The European Central Bank (ECB) has released its intentions to form a crypto regulatory framework that aims to make how banks offer crypto assets more consistent.
There is currently no harmonised regulatory framework governing crypto-asset activities and services in the EU, but the ECB said this will change with the finalisation of several regulatory initiatives at European and international level.
Within the EU, the Council presidency and European Parliament recently reached a provisional agreement on the markets in crypto-assets (MiCA) proposal, which will bring crypto-assets under a regulatory framework.
The ECB said that internationally, the Basel Committee on Banking Supervision is monitoring banks’ exposures to crypto-assets and will issue its detailed rules on the prudential treatment of such exposures in due course.
However in the meantime, the ECB acknowledged that national frameworks governing crypto-assets diverge quite extensively.

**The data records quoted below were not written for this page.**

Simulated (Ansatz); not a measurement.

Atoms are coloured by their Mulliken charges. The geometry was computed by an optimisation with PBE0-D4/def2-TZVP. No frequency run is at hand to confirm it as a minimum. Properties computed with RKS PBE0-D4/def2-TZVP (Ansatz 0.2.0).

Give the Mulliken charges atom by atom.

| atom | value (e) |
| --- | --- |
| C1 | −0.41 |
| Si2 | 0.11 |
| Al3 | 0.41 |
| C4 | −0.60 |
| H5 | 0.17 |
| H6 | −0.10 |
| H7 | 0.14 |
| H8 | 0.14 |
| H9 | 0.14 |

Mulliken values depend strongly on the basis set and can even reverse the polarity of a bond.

The bank said the framework will highlight the most relevant points of the Capital Requirements Directive (CRD) criteria when assessing licensing requests covering crypto-asset activities and services.
The bank said it will pay particular attention to business models, internal governance, and fit and proper assessments.
In a statement, the bank said, “Licensing of credit institutions is essential for the public regulation and supervision of the European financial system. Indeed, confidence in the financial system depends upon public awareness that only licensed institutions are operating within it.”
The bank added, “At the same time, licensing should not stifle competition, financial innovation or technological progress. Crypto-asset markets are developing apace, with banks considering whether to get involved, and it is the role of the European Central Bank – as the authority in charge of banking authorisations in European banking supervision – to ensure they do so safely and soundly, while respecting the above principles.”
Earlier this year, reports revealed that the ECB was expected to issue a warning to Eurozone countries around the need to harmonise cryptocurrency regulation, the Financial Times has reported.